Women farmers based in the countryside in the country have appealed to the government to institute an agricultural fund to serve their needs financially to increase agricultural production in Ghana.
“Rural women farmers have consistently been overlooked as far as policies to help their needs are concerned, more importantly, it has become so difficult to access agricultural credits to help in farm production,” says Mrs Lydia Sasu, the Executive Director of Development Action Association.
Given that over 70% of Ghana’s agricultural production is done by smallholder farmers, mostly women in the rural areas, there is the need for the government to put in place measures that address the needs of rural women farmers, she adds at the 2014 World Rural Women’s Day celebration at Asuboi in the Eastern Region.

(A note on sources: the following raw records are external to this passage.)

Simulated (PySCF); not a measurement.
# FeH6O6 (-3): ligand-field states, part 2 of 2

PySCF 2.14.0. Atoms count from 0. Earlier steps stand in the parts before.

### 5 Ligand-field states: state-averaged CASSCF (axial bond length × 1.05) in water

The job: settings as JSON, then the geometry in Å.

Rural women farmers are actively in the value chain of agricultural production from the production, processing and utilisation of agriculture, playing very critical role in ensuring food security in the country.
Ghana’s problem in the agricultural sector has been making sure farm produce are made available in areas that are needed due to poor infrastructure thus resulting in post-harvest losses.
Rural women farmers in Ghana contribute significantly to food production thereby enhancing food security, yet they are faced with numerous challenges such as finance to increase food production, Mrs Sasu emphasised at the event on the theme, ‘The Role of Rural Women Farmers in Food Security.’
Ghanaian agriculture is overwhelmingly dominated by smallholders located in rural areas, mostly women; many commodities, including cocoa, maize, and cassava, are produced predominantly on small farms. More than 70 percent of Ghanaian farms are 3 hectares (ha) or smaller in size.
Global population in the world is expected to increase to 9 billion people in 2050 with developing countries accounting for two-thirds and about 80 per cent of women engaged in food production thus policies and strategies to increase food production has received lots of international discourse.
Today, humanity is facing two major challenges: the increase in the world’s population, meaning more mouths to feed, and the effects of climate change, Mrs Sasu stressed.
“Rural women are major participants in the struggle to deal with these challenges; they are at the heart of the solutions to these problems, through their direct involvement on the ground,” Sasu noted.
Rebecca Eshun, a fish processor, stated that women in fish processing have come together to meet the fisheries commission to restore the depletion of fish which they face.
“We are in the process of working towards building the resources. It is through this processing that we are able to take care of our children”.
The Deputy Minister of Food and Agriculture in charge of crops, Dr Ahmed Yakubu Alhassan, says the government would put in place measures and strategies to assist rural women farmers to ensure that their activities are improved.
He however urged the rural women farmers to always engage the ministry as a group, saying “it is always to difficult and most at times unlikely for the ministry to undertake planned programmes with individuals farmers given the problems associated with it”.
World Rural Women’s Day got its start in 1995 at the UN Conference for Women in Beijing, as a way to honour rural women who make up ¼ of the world’s population. Rural women contribute to the majority of global food production, reaching as high as 80 per cent in Africa and 60 per cent in Asia.
Targets for improvement of the agricultural industry have sadly failed to take this reality into consideration. Despite the impressive contribution to the industry, women receive only 1 per cent of agricultural credit, own only 2 per cent of the agricultural land, and receive only 5 percent of credit extension resources.